There isn’t a week that goes by where someone doesn’t ask “So, where are you from?” I always say “pick a state” – because there isn’t really a good answer .
I’ve lived in a lot of states, some by my own design but most because I grew up in a military household. Let me tell you, at no point in time during a military upbringing do you get to suggest where we move next.
Nope. That’s someone else’s job.
So culturally I’m not really from anywhere. Early on, like before I was in 2nd grade, I’d already lived in Wyoming, Ohio, Florida, Texas and Washington state. So I can’t really claim to be a Texan – or a Buckeye.
Then through my school years I lived in Alaska, New Hampshire and Nebraska. So I can’t really say I’m a lifelong Celtics fan, nor can I claim to be a Husker.
But it didn’t stop there. Since high school I’ve lived in Romania, Colorado, Illinois, Arizona and now my second town in Tennessee. At no point in those moves did some “culture” stick. No discernable accent. No regional food preferences. . . it’s like I belong to some Nomadic diaspora to which there is no Facebook fan page.
The only time this “lack of cultural identity” has hurt me was back in high school. I was trying to win a “scholarship” to study in Japan for a semester, like a sister-city exchange program.
My application got selected as a finalist, and the final acceptance hurdle was a trip out to Grand Island, Nebraska for a formal interview. It was clear, immediately, that I was different from the6 or 7 other finalists.
I didn’t own cattle. My family hadn’t lived there for generations, and I wasn’t “corn fed” from birth. I did OK in the interview, but one of the qualifications they spoke about was choosing someone who was a good representative of the state.

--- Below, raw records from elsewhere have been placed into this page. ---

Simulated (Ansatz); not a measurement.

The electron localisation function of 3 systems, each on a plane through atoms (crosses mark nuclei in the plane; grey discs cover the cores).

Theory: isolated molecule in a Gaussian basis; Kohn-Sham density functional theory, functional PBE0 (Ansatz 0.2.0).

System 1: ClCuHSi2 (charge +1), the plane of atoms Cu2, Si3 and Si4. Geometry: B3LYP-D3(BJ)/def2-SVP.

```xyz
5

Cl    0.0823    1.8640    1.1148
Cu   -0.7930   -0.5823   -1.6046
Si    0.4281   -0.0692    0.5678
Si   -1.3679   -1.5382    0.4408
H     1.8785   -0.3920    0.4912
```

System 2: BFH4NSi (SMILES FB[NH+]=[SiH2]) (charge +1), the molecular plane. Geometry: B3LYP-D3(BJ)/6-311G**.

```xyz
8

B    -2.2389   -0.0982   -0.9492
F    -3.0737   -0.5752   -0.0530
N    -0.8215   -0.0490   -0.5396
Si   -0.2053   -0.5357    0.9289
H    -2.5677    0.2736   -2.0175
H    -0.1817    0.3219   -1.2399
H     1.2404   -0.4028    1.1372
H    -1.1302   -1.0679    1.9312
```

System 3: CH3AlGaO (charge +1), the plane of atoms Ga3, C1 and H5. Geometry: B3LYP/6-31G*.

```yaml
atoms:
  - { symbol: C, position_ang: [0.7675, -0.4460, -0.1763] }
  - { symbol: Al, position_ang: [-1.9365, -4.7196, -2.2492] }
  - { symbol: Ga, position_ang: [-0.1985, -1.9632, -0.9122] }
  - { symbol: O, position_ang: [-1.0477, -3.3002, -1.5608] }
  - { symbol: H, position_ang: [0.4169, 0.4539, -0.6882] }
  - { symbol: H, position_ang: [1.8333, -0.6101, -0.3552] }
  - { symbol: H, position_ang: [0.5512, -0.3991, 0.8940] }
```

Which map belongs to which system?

That, I was not. So I, didn’t win.
Other than that, my “cultural disability” has never really come into play. On the flip side, people now ask me about places all the time. And on occasion, I’ve got to catch people lying about having visited a place (No, you didn’t take a boat ride under the Eiffel Tower).
So my cultural heritage is “domestic nomad”, with a little patriotism mixed in. Nevertheless, I don’t regret any of it. It’s my life. One thing I can always guarantee – I’m always looking for the next place.
And now that I’m no longer “growing up military”, I get to choose where.